Prove that $\sqrt{2} + \sqrt{3} + \sqrt{5}$ is irrational.

Let's argue indirectly...

Assume that $\sqrt{2} + \sqrt{3} + \sqrt{5}$ is rational.

As such, we can find a rational number $r>0$ where $$\sqrt{2} + \sqrt{3} + \sqrt{5} = r$$ Suppose, following a natural instinct, we try to reduce the number of radicals in this equation. We can start by pulling the $\sqrt{5}$ to one side and then squaring both sides...

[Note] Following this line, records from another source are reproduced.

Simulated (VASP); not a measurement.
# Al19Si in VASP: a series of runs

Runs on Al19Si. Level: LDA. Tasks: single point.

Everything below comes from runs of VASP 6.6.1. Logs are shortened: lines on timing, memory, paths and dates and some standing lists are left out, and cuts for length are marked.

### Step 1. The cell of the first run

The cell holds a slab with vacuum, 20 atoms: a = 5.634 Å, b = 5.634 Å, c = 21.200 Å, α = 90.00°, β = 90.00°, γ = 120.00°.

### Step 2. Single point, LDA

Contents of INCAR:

$$\begin{align}\sqrt{2} + \sqrt{3} &= r - \sqrt{5}\\
(\sqrt{2} + \sqrt{3})^2 &= (r - \sqrt{5})^2\\
2 + 2\sqrt{6} + 3 &= r^2 - 2r\sqrt{5} +5\\
2\sqrt{6} &= r^2 - 2r\sqrt{5}\\
(2\sqrt{6})^2 &= (r^2 - 2r\sqrt{5})^2\\
24 &= r^4 - 4r^3\sqrt{5} + 20r^2\\
4r^2\sqrt{5} &= r^4 +20r^2 - 24\\
\sqrt{5} &= \frac{r^4 +20r^2 - 24}{4r^2}\end{align}$$

Recall, non-zero rational numbers are closed with respect to addition, subtraction, multiplication, and division -- so $\dfrac{r^4 +20r^2 - 24}{4r^2}$ must be a rational number. But then, $\sqrt{5}$ must be rational. We know this can't be! We have our desired contradiction. As such, we must reject our assumption.

Instead, its opposite must be true: $\sqrt{2} + \sqrt{3} + \sqrt{5}$ is irrational.